But taking all the necessary precautions, and keeping an eye on things as the packs age, can help to prevent any safety issues from popping up.
Capacity differences are really just a performance concern, not an inherent safety issue. The lowest capacity p-group determines the performance (range) for the entire pack.
I don’t think this is even possible unless the multimeter is internally fked. I’m trying to think of how you could do it with a working multimeter and by only connecting the probes to the battery and I can’t think of any way that could happen even if you wanted to short the battery with it. The probe tips are too small and if you can touch both terminals of your pack with one probe then your pack would have already fried itself. the distance is short enough that the current could arc through the air
Well you could either have it on current measuring mode, instead of resistance measuring mode, or, the more likely option IMHO, is you could accidentally touch the two probes together (to each other) while they are stuck inside the female XT connector.
Either of which will probably give you a very, very sharp reminder on how extremely important it is not to do this.
@Crate I would recommend not connecting these in parallel. If you want the jump pack, I would treat is as a second pack and set up some kind of switching system with loopkeys or other, to change between main pack and jump pack.
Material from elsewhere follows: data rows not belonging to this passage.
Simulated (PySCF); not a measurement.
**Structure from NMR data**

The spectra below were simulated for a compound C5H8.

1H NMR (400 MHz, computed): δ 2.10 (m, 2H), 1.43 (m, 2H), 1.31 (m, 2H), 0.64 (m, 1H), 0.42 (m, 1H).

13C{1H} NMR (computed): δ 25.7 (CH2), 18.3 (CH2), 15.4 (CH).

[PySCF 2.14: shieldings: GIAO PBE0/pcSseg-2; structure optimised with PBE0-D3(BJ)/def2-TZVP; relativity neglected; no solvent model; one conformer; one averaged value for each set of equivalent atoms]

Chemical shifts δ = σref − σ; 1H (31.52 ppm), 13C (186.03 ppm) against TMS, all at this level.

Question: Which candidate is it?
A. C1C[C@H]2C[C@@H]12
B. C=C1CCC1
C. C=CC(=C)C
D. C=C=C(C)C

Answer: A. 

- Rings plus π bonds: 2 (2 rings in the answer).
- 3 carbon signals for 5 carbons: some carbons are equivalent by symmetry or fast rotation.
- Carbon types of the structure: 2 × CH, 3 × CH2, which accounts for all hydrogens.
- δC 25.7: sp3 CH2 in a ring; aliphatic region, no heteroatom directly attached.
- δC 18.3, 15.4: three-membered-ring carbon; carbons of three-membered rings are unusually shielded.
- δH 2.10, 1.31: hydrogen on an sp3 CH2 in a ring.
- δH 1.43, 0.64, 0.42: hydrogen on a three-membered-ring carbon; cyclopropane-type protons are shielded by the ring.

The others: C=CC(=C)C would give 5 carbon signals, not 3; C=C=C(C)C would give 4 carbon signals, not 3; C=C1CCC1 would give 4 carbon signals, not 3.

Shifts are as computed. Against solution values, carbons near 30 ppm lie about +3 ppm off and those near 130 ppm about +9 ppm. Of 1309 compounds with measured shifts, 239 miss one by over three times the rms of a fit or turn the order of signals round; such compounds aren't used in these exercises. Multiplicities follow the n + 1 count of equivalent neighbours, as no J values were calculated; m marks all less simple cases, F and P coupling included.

Keeping everything separate for charging and discharging is just simpler and safer IMO. I think @dskate did something with switchable packs on one of his builds. Spruce moose?
I did. I had two 10S3P packs inside a wooden enclosure on the deck. I wired it so I could swap a loop key from one port to another on the enclosure and switch between the batteries. Worked great. Here is the diagram for how it was wired. I ended up putting a few of the elements in different locations (lcd battery screens, didnt end up doing the underglow etc) but the wiring followed the layout shown here.
I really like the dual loopkey input with single key design. As soon as you feel your battery start to sag, you pull out the key and plug it into the other pack. Boom - no sag!
Yeah worked great! I’m considering adding a similar design on my current build so I can do an additional top mount auxiliary pack for longer rides. Then be able to not have it when I don’t need the extra range.